March 22, 2016 / 1:03 PM / 4 years ago

Wall Street set to open lower after Brussels explosions

REUTERS - Wall Street looked set to open lower on Tuesday after explosions in Brussels sparked fresh geopolitical concerns and sent investors scurrying for safe-haven assets.

A trader works on the floor of the New York Stock Exchange shortly after the opening bell in New York, March 14, 2016. REUTERS/Lucas Jackson

At least 26 people were killed in twin attacks on Brussels airport and a rush-hour metro train in the Belgian capital, triggering security alerts across western Europe.

European markets fell, while traditional safe havens gold and government bonds firmed up as reports of the events in the de facto capital of the European Union unfolded. Airline and travel-related stocks were the worst hit.

Shares of American Airlines, Southwest Airlines, Delta Airlines, United Continental Holdings, JetBlue Airways, and Spirit Airlines were down between 3.3 percent and 1.6 percent in premarket trading.

Delta and United Airlines rerouted Brussels-bound flights to other locations following the attacks.

Gold rose 1 percent to $1,255 an ounce, while oil prices were swept lower.

“With economic growth so tepid around the world, including in the United States, the susceptibility to any type of terrorist attacks could highlight the market’s fragility,” said James Abate, chief investment office of Centre Funds in New York.

Markets have reacted negatively to terrorist attacks such as the one in Paris last November, before quickly recovering.

S&P 500 e-minis were down 8.25 points, or 0.4 percent, with 239,184 contracts traded at 8:38 a.m. ET (1238 GMT). Nasdaq 100 e-minis were down 20.5 points, or 0.46 percent, on volume of 29,476 contracts and Dow e-minis were down 47 points, or 0.27 percent, with 35,182 contracts changing hands.

Cruise operator Carnival Corp’s shares were down 3.7 percent at $47.93, while travel-website operator Expedia was off 3 percent at $107.50 and peer Priceline fell 2.6 percent to $1315.50.

For financial markets, the events in Brussels come at a time when liquidity is starting to dry up ahead of the Easter holiday and investors are planning to cash in on a steep rally in stocks over the last few weeks.
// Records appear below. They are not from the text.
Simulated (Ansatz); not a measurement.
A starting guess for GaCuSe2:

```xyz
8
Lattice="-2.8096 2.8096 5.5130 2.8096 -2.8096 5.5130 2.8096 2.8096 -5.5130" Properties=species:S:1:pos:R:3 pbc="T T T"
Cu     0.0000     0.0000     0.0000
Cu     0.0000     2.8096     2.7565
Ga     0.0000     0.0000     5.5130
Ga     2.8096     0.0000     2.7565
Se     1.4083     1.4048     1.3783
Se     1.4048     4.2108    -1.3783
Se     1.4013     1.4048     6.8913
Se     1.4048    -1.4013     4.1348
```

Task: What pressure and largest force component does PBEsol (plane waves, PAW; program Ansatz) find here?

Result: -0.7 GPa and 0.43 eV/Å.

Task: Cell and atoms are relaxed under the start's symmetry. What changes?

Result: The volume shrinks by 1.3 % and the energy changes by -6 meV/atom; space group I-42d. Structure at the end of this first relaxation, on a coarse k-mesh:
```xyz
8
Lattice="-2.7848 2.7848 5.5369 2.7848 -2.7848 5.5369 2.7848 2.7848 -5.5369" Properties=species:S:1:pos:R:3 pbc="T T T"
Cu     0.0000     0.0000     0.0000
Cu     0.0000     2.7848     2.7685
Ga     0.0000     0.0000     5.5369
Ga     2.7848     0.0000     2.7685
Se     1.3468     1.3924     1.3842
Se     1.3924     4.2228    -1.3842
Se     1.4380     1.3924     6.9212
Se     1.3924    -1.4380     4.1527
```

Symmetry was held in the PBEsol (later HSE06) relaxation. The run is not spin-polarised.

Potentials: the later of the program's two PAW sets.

The S&P 500 has risen about 8 percent in the past five weeks and is about 4 percent away from its all-time high.

“We’re getting to the point in time where we’re overbought in the short run. I wouldn’t be surprised heading to the long weekend if we saw some profit taking,” said Art Hogan, chief market strategist at Wunderlich Securities in New York.

The Brussels attacks eclipsed encouraging economic data out of the euro zone, while Asian shares had faltered earlier over hints from U.S. Federal Reserve policymakers about an earlier-than-expected increase in interest rates.